Dave's Fanboy Sermon                        
What Kind of Comics Do We Sell Here, Anyway?

A kind, elderly woman came into the store the other day and asked, innocently enough, "What kind of comics do you sell here?"
Ever the conscientious store owner, I replied with a warm smile: "Oh, we sell all kinds of comics here. Mystery comics, humor comics, science fiction...all kinds of comics!"
She snorted derisively as she scanned the wall. She clasped her hands behind her back like a school marm and walked a casual loop around the store. Finally, she approached the counter once more. She cocked her head suspiciously and asked in a low voice, "You got any of them naughty books?"
Taking no chances, I softly said, "Oh no, ma'am. We only carry wholesome books here. Good old fashioned family reading!"
Her look told me she knew better, but she snorted again and left.

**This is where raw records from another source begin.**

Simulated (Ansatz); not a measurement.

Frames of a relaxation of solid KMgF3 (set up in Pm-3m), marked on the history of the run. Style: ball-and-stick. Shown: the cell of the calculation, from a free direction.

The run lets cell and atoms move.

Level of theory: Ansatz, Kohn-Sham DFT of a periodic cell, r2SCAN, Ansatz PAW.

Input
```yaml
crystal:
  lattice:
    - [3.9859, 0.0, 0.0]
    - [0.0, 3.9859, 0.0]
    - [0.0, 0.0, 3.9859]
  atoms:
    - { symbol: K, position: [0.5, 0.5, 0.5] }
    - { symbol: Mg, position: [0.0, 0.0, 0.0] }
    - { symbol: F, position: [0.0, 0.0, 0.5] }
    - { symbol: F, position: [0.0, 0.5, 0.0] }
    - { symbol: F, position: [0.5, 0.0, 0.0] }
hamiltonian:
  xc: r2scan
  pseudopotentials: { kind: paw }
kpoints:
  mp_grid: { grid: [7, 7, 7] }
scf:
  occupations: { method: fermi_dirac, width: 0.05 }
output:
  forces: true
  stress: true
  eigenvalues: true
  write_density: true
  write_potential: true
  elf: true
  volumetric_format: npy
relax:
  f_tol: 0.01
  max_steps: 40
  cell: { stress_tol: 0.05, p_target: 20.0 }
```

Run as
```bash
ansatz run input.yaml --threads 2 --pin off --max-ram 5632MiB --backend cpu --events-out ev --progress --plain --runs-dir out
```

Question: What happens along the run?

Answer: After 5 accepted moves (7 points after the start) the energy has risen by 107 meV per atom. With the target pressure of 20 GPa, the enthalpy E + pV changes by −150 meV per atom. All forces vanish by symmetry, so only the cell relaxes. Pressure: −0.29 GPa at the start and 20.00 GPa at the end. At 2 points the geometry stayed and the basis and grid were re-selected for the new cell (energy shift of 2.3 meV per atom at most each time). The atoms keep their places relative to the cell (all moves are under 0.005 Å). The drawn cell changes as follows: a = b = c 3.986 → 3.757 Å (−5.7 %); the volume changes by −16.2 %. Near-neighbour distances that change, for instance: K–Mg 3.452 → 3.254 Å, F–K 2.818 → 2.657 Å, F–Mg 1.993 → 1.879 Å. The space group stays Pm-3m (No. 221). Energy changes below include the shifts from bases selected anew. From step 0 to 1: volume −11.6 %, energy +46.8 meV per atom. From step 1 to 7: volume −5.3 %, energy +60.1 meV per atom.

A short time later, another "customer" entered. I could barely see his three day growth of beard from behind the upturned collar of his rain coat. It was far too hot a day for his heavy clothes, but somehow I knew that wasn't the reason he was sweating. He looked around the store, making sure no one else was inside. Then he leaned on the counter and asked in a voice almost too quiet to hear: "You carry 'comics'?"
"What kind of comics do you mean?" I asked.
He looked around the store again, coughed twice and then said, "You know...'adult' comics."
I looked at him carefully. Then, after verifying that he was in no way affiliated with the Smith County police department I motioned for him to follow me. I took him to the back of the store, to our "special" section that was behind a thick, black curtain. His heavy breathing told me this was exactly what he wanted: this was where we kept our Marvel Comics.

He immediately picked up the latest issue of Nova, with Gamora on the cover wearing a body thong that left little to the imagination. I think the rather large sword which she held added just the right touch of suggestiveness, even if the severed head in her hand was a bit distracting. It was close, but not quite what he was looking for. Next, he noticed an issue of Ms. Marvel. Tigra, dressed in the tiniest of swimsuits was on top of Ms. Marvel, her tail poking out of her bikini bottom as the two pulled at each others hair in a vicious cat fight.

Finally, he spied just what he was looking for. The latest issue of Heroes For Hire! On the cover, three women were bound, there arms tied above their heads, ample, sweaty cleavage thrust forward as a look of terror filled their eyes. Several tentacles snaked their way towards them, dripping viscous slime in moist, full color detail. The man's eyes lit up and his breathing became even more frantic. This! This was what he was looking for! He carried the book to the counter, small flecks of spittle forming at the corners of his mouth. His hands shaking with anticipation, he paid me and quickly left the store. I quickly ran to the back, washed my hands three times and then returned to the front, where I looked longingly at the Archie and Disney comics gathering dust on the "family friendly" rack.

I'm not naive, folks. I know that "sex sells". I wouldn't for a moment suggest any sort of censorship. However, a little greater sense of good tastes on the part of the publishers might be welcome. They complain frequently that they simply can't get younger readers interested in comic books, then they publish books with covers that would get them racked with Maxim or FHM in any respectable newsstand. Admittedly, this is not a pervasive problem. Lots of comics are marketed on the strength of their stories. But there are still enough books that feature ridiculously endowed women in suggestive poses on their covers to make me just a little nervous when a mother comes in to shop for their child.

These things seem to go in cycles, with publishers pushing their boundaries as they search for a greater market share, unsure of just exactly who their customers are. The irony is that I know who their customers are. Many of their customers are grown men who now have children of their own. Surprisingly few of the people who come into my store are looking for lascivious material. I've admitted to being somewhat old fashioned. And I've been told on more than one occasion that my view of comics might be a little out dated. Fair enough. But call me hopeless throwback if you must, but I still prefer comics that I don't have to hide from grandma. Perhaps there was a certain illicit thrill in reading books that you knew were socially unacceptable. For me, at least, that thrill passed many years ago. I grew up.

Perhaps it's time for the publishers to do the same.